OK, I guess I'll do another log since all I have to do is copy and paste some stuff from a reddit post: https://www.reddit.com/r/m68k/comments/63ov3e/fast_68000_block_memory_move_routine_comparison/
simple memory move routines based around MOVE and DBRA are often regarded as fairly fast on the 68000:
.loop: MOVE.L (A0)+,(A1)+ ; do the long moves DBRA D0,.loop
This runs decently fast on the 68000, a bit faster on the '010 and above due to the fast loop feature they added for DBRA, especially if your RAM is otherwise slow. However, it's not the most efficient way for the '000, or the '010, and certainly not the higher variants of the 68000.
Enter the MOVEM instruction. This single instruction is capable of loading up to 16 long words, with only the instruction overhead fetch of a single instruction. The problem? You can't use the postincrement mode for the destination, only the source, so you have to manually (in a separate instruction) add to the destination pointer. Additional complications include that using the stack pointer or your source and destination pointers to hold data within a MOVEM are probably not a good idea:
MOVEM.L (A0)+,D0-D7/A0-A6 ; not a good idea, unless you're sure this is what you want. behavior varies by CPU
So in reality, assuming you don't want to use your stack pointer either (also not a good idea if you're running in supervisor mode especially) you should set aside 4 registers, one for source, one for destination, your stack pointer, and a loop counter.
Anyway, I started getting curious whether or not a MOVEM based routine would be faster than a simple MOVE; DBRA like the first example. The MOVE; DBRA has virtually no instruction fetch time, but the MOVEM routine has less loop overhead due to transferring large blocks per loop iteration rather than a single byte/word/long. I decided to run a test on real hardware. I set up the routines shown below to transfer a 256K block 256 times, and timed them with a stop watch. A stipulation on either routine is that they must have word aligned source and destination.

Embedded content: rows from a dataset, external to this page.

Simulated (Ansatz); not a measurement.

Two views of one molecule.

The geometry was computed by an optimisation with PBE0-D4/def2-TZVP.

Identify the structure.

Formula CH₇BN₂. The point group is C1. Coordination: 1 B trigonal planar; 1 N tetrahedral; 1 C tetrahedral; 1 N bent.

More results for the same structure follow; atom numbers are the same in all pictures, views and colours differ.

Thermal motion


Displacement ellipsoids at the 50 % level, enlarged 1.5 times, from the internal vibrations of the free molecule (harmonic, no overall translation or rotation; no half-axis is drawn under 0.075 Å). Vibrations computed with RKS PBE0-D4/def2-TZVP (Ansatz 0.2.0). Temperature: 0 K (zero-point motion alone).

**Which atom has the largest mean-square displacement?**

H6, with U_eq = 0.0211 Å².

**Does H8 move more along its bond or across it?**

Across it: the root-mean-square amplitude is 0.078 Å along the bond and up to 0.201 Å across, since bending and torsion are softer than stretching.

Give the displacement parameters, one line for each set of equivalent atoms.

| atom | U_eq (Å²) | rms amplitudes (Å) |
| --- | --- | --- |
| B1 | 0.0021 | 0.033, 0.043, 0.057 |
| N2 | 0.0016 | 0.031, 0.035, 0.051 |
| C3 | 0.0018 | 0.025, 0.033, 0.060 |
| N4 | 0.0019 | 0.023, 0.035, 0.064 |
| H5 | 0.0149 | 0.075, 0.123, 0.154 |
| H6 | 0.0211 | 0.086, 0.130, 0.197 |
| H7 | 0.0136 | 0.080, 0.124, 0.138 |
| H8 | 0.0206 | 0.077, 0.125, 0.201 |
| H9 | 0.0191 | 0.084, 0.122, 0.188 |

; 68K block memory move using MOVEM ; this routine is roughly 2.5x faster on a motorola 68332 running out of its fast 2-cycle TPURAM ; the test was performed by moving a 256K block approximately 256 times (might have been an off by one in there.) ; the block was moved from SRAM to SRAM each time by each routine. Both routines ran out of fast 2-cycle TPURAM. ; in theory, the above doesn't matter much for the 2nd routine, since should run entirely in the special loop mode. memmovem: ; parameters: ; A0 - source (word alignment assumed) ; A1 - destination (word alignment assumed) ; D0 - size in words (0 is undefined) ; variables ; D0 - size in MOVEM blocks (rounded down) ; D1 - number of words not included by above ; D1 - reused for MOVEM DIVUL.L #24,D1:D0 ; 22 words per MOVEM SUBQ #1,D0 ; needed for the way DBRA works SUBQ #1,D1 BMI .loop ; if D1 negative, we happen to have round number of MOVEMs LSR.W #1,d1 ; convert from word count to long count BCC .longloop MOVE.W (A0)+,(A1)+ ; correct for word .longloop: MOVE.L (A0)+,(A1)+ ; take care of long moves first DBRA D1,.longloop JMP .loop .outerloop: ; do MOVEM sized moves SWAP D0 .loop: MOVEM.L (A0)+,D1-D7/A2-A6 ; 12 long words MOVEM.L D1-D7/A2-A6,(A1) ADDA.W #48,A1 DBRA D0,.loop SWAP D0 DBRA D0,.outerloop RTS memmove: ; parameters: ; A0 - source ; A1 - destination (word alignment assumed) ; D0 - size in words (0 is undefined) LSR.W #1,D0 ; convert to long count BCC .longloop MOVE.W (A0)+,(A1)+ ; correct for word jmp .longloop .outerloop: SWAP D0 .longloop: MOVE.L (A0)+,(A1)+ ; do the long moves DBRA D0,.longloop SWAP D0 DBRA D0,.outerloop RTS
These routines were run from inside my 68332's TPURAM, a very fast 2-cycle SRAM internal to the 68332. This reduced instruction fetch times for the MOVEM routine as much as possible, and is not an unreasonable purpose to use the RAM for, in my opinion. The 68332 was running at ~16MHz. The 68332 is based around the CPU32 core, and it has the fast DBRA loop feature. The results? clear as crystal: 20 seconds for the MOVEM based loop, and 48 seconds for the simple MOVE based loop. You'll notice in both cases I made sure to take advantage of long transfers despite 16 bit bus to reduce looping overhead.
Another potential speedup for moving big blocks of data around exists on the '040: the MOVE16 instruction. However, this has it's own stipulations (mumbles something about cache blocks) and I don't have an '040, so I won't go into it.
Another note is that the MOVEM routine doesn't work so well for moving from a single I/O address, unless you specifically design your I/O mapping to allow it. You can set up the I/O decoding to ignore the lowest 6 bits of the address and use ADDR6, ADDR7, etc. in place of the low order bits. You can then safely MOVEM to/from the first occurrence of the I/O register you intend to transfer to/from, and the subsequent transfers will use higher addresses, which still correspond to the same I/O register. This could be useful for fast peripherals that can run more or less at the speed of the bus (and will make the bus wait if they can't) like a PATA HDD, for example (or CF, same thing almost).
Additionally, moves of a constant size using MOVEM can potentially be unrolled without taking as much code space as unrolling a simple MOVE.L would. Some smaller transfers may take only a single pair of MOVEM to complete as well, meaning no loop overhead at all.